Mon • Mar 1st, 2010 • by Tom Nees • Comments 0
During the winter Olympics the announcer for the two-man bobsled competition explained that the pilot must not allow himself to be controlled by the track. I wondered about that. The track is a given. It doesn’t do anything. It’s just there. How can it determine the result?
I learned that if the bobsled pilot allows the track to control him it will mean defeat if not disaster. So it is with leadership. There are givens for every leader, circumstances they do not create yet must control.
Leadership like bobsledding requires skill—the skill to guide with a steady hand. Sometimes the givens are well known—like the bobsled course where teams have the opportunity to practice in advance. No surprises there. But even though they’ve been down the track many times, success requires focus, concentration and determination.
In leadership, as in life, we are not given the opportunity to practice in advance. And the givens are always changing—nothing remains the same. Discontinuous, unpredictable change is more often than not the course of life. When the course keeps changing we may find ourselves reacting, trying to hold on, out of control, unsure of the outcome.

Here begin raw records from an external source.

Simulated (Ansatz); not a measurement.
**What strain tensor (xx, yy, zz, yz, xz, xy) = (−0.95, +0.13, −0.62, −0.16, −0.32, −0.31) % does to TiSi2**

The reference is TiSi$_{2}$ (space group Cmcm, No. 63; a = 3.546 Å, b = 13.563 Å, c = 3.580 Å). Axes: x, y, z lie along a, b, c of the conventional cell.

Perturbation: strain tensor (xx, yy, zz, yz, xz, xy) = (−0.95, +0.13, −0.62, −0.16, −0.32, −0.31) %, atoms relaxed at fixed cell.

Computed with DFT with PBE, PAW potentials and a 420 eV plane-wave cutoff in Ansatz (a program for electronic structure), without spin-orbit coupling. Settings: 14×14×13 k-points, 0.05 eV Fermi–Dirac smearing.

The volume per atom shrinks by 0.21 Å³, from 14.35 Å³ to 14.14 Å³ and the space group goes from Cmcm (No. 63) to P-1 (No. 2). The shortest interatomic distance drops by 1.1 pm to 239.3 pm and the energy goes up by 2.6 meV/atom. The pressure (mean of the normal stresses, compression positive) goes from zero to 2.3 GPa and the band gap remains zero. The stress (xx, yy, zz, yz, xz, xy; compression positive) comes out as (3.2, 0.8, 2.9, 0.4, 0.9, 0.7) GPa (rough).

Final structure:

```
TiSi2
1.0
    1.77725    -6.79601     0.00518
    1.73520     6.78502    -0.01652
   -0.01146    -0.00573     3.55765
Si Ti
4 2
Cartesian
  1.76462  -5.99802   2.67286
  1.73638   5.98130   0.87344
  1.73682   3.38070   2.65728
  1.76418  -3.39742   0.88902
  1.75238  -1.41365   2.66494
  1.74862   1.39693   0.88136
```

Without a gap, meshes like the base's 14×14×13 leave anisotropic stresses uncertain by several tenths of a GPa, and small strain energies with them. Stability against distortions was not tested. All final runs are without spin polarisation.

Successful leaders take charge of themselves as well as their bobsled/assignment.
I’ve seen leaders lose it emotionally. They continue to go through the motions for a while but they have given up on the inside—like coasting down the bobsled track hoping to finish without overturning.
Others lose control of the bobsled itself. However talented, well trained and committed, through a lack of focus and discipline they allow the demands of their assignment to shape them. I have seen it often. The job shapes the leader rather than the leader shaping the job.
In Olympic competition split seconds separate the winners from the rest. Fortunately, in leadership as in life we don’t have to compete to succeed.
Nevertheless the leader in a bobsled is either controlled by or in control of the track.